'The USA knows that for us spying is a crime'
Published: 20 Jan 2014 12:31 GMT+01:00
Updated: 20 Jan 2014 12:31 GMT+01:00
German reaction to President Barack Obama’s much-anticipated speech on Friday on the future of NSA spying has veered from skepticism to veiled threats with politicians suggesting legal action is a possibility.
- Obama to Merkel: Don't worry about spying (19 Jan 14)
- Berlin welcomes Obama pledge on NSA spying (18 Jan 14)
- Obama: We won't tap allies' phones (17 Jan 14)
Parliamentary chairman of the centre-left Social Democrats (SPD) Thomas Oppermann said on Monday: “A 'no spy' treaty must come. Obama’s speech on Friday can only be the beginning. The USA knows that spying for us is a crime.”
“The German justice system will not stand idly by if the efforts of the NSA blithely continue here,” he told Bild newspaper on Monday.

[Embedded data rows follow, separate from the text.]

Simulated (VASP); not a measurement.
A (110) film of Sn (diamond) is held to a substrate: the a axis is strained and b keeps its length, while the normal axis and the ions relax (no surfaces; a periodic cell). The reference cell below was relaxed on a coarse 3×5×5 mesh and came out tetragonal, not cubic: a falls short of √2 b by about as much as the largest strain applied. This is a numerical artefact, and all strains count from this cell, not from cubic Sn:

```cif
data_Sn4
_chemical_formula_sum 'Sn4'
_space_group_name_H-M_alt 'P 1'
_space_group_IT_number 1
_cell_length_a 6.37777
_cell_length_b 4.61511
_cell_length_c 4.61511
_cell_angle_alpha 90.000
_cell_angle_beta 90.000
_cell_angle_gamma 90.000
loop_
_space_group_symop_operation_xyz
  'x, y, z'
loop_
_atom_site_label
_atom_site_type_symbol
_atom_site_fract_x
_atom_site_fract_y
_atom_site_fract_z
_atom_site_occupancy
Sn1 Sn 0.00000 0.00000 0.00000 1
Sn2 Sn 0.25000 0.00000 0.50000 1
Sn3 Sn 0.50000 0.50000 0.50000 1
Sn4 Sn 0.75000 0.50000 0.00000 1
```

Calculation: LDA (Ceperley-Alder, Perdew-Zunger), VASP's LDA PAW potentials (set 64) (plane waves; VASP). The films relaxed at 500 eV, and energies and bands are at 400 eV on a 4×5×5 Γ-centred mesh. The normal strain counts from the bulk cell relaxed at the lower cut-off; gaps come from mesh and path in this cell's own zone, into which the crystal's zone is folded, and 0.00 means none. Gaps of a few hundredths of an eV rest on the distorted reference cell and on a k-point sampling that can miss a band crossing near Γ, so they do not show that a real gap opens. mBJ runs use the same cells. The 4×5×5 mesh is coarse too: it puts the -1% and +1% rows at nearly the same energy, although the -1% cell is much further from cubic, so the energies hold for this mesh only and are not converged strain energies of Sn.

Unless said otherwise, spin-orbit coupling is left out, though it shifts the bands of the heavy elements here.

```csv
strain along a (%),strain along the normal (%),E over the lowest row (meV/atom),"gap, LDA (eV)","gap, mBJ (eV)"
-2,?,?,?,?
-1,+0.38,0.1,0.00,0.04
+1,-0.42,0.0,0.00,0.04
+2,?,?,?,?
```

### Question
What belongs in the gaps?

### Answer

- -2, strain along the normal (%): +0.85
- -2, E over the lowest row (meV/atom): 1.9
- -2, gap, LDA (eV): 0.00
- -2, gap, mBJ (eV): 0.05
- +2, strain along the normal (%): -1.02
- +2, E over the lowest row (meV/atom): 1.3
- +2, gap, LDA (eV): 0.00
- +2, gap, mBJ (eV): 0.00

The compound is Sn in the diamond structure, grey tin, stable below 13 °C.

Magazine Der Spiegel reported on Monday that the Federal Attorney General, Harald Range, told the country’s Minister of Justice, Heiko Maas, that there were grounds for a criminal investigation into the alleged tapping of Chancellor Angela Merkel’s phone by the US National Securtiy Agency (NSA).
And it appears the Minister of Justice, who is authorized to give orders to the Federal Attorney General, would not block an investigation. A spokeswoman for the Ministry confirmed on Sunday: "The Federal Prosecutor decides completely independently."
The head of the Foreign Affairs Committee in the German Parliament, Norbert Röttgen, also criticized Obama’s speech but said he wanted to avoid harming the German-US relationship further.
“I have one criticism. Are secret services allowed to do anything that is technically possible? Obama basically affirmed this was the case,” he told broadcaster ZDF.
“We have a real problem, but I’m against an escalation,” the politician from Merkel’s CDU party added.
Meanwhile interior minister Thomas de Mazière welcomed Obama’s reforms in an interview on Sunday with television channel ARD. "It was a good and important speech and we welcome the progress," he said.
And Germany’s media greeted Obama’s statement with a mixture of hope and disdain.
The Berliner Morgenpost wrote: “Finally the American President seems to have grasped the extent of the breach of trust caused by the mass spying of his intelligence services.
“He has declared he will reduce the massive collection of data both at home and abroad and that heads of state and government will now be allowed to have a phone conversation undisturbed, but on the condition that the national security of the USA does not require [listening in].
“That leaves many questions wide open…The speech on Friday was, so far, little more than a glimmer of hope.”
Berlin’s Tagesspiegel asked: “What will change for non-Americans? They should rest assured that their rights will be better protected, says Obama. But who will guarantee that – and who will check it?
“The White House will in future determine which governments should be monitored, not the NSA. But there will be no end to the practice of spying itself. In all, Obama has disappointed the expectations of many Germans. That should not surprise us. He is the President of Americans and they think differently and carry on using the, from their perspective, traditional methods, indifferent to outrage abroad.”
The conservative Frankfurter Allgemeine Zeitung said: “It is evidently not the case that the US President does not care about the international outcry over the spying of the secret service the NSA and the criticism from his own country – regardless of which he takes the most seriously.
“The big surveillance net will no longer simply be swung across the land, the population and the world, as long as Congress passes the proposals. This will not be enough for civil rights organizations, but it is more than was expected. And it is sure to annoy the secret services.”
Volksstimme Magdeburg said: “At first sight, it seemed as if US President Obama would get through to his intelligence services, after the outrageous revelations on surveillance practices of his intelligence services.
“He would stop the huge collection of communicative data, the private sphere and the civil rights of all people should be better protected. And Obama is even expressly banning his secret services from spying on heads of government.
“But on a closer examination, Obama’s speech turns out to be a placebo for his critics, the effects of which will not last for long. When it comes to a matter of national security, the intelligence services are allowed to continue spying…Obama points out, quite reasonably, that surveillance must be permitted to prevent acts of terrorism. And yet it was under just this cloak that the mass collection of the NSA first started.”